Maine’s peninsulas don’t lend themselves to a quick side trip, so target your shopping based on your final destination. If you’re headed down to Harpswell, make a pit stop at Black Sheep Wine Shop, a favorite of Upton’s for its wide selection that spans from natural to classics and its unique vibe. “It’s basically this guy’s house, and he has a little side room that’s a wine shop—you ring the doorbell, and he comes out,” she says.

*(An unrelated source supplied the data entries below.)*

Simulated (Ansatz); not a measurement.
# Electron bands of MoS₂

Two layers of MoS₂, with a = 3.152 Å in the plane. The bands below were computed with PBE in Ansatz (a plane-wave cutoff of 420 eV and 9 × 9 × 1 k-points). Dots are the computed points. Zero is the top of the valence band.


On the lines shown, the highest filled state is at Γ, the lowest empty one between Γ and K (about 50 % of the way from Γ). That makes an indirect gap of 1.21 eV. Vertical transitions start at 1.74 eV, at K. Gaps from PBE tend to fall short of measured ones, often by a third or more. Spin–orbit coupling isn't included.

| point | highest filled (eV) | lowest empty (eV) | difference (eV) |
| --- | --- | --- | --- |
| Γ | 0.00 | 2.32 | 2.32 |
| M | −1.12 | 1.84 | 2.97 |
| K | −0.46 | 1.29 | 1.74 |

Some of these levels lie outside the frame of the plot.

On the Blue Hill peninsula, Upton recommends the Blue Hill Wine Shop, a quirky, well-stocked gem of a store where leaving without chatting with the purveyor, the iconic Max Treitler, would be a grave error on both the wine-buying and memorable-travel-experiences fronts. If you’re wandering northward, make a pit stop in Warren for a visit to the farm of Oyster River Winegrowers—its Morphos pet-nat is the perfect crisp warm-weather sipper—or in the shoulder season, visit the Oyster River tasting room on Main Street in downtown Camden. 

Glidden Point - shucking oysters on dock
Image Courtesy of Kelsey Gayle Photography

Where to Eat

This being Maine, seafood is in order. In good weather, a trip to Glidden Point Oyster Farms is a must, says Upton: “They always have good wine that’s delicious with oysters—it’s nothing crazy or fancy, but the surroundings and the activity in and of itself are super fun.”

In Wiscasset, hit up the riverfront Jolie Rogers Oyster Bar and toss back a few Mere Points or Pemaquids cracked open by none other than the U.S. National Oyster Shucking Championships’ fourth-place finisher. “[Co-owner] Andy [Rogers] shucks the cleanest oyster that I’ve ever seen,” says Brian Smith, winemaker at Oyster River Winegrowers. For the requisite lobster roll, Smith is a devotee of McLoons Lobster Shack in Spruce Head. “It’s one of those great eat-outside, fresh-seafood kind of places, and somehow their buttered roll is just perfect.”

The MidCoast has plenty of standout restaurants, but the darling of industry pros is Sammy’s Deluxe in Camden. Much of the seafood and other ingredients at the unpretentious spot have been fresh-caught or foraged by chef-owner Sam Richman himself. “It’s just a guy cranking out food that he believes in,” says James. “I think people are starting to recognize that he’s actually cranking out some of the best food in New England.” 

And in Rockport, the Italian-inflected Nina June—run by Camden-born chef Sara Jenkins, who grew up moving from place to place throughout the Mediterranean—is worth a pilgrimage. “They have really beautiful, incredible food, gorgeous space, gorgeous view, lovely wine,” says Upton. “From a total experience perspective, that’s a winner for sure.”

Norumbega Inn
Image Courtesy of Douglas Merriam

Where to Stay

Coastal Maine is swimming in quaint family-run inns, but the Hales are fans of the Lincolnville Motel, just off Route 1. “We go up every year for a few days to kick off summer, we’ve gone almost since she’s been open,” says Orenda. “It’s a favorite.” Set in a spruced-up 1950s motel just off Route 1, the rooms are bright and breezy, with record players and pared-down furnishings.

For those who prefer a luxury stay, the recently refreshed Norumbega, a turreted Gilded Age-mansion-turned-inn just north of Camden, feels of-the-moment despite its historic setting. Scrappier travelers should pack a tent and head to Reach Knolls, a perfectly situated campground in Brooklin, on the Blue Hill Peninsula, says Upton. “It’s right on the water, and the people who run it are a hoot, it’s just a really beautiful camping spot.”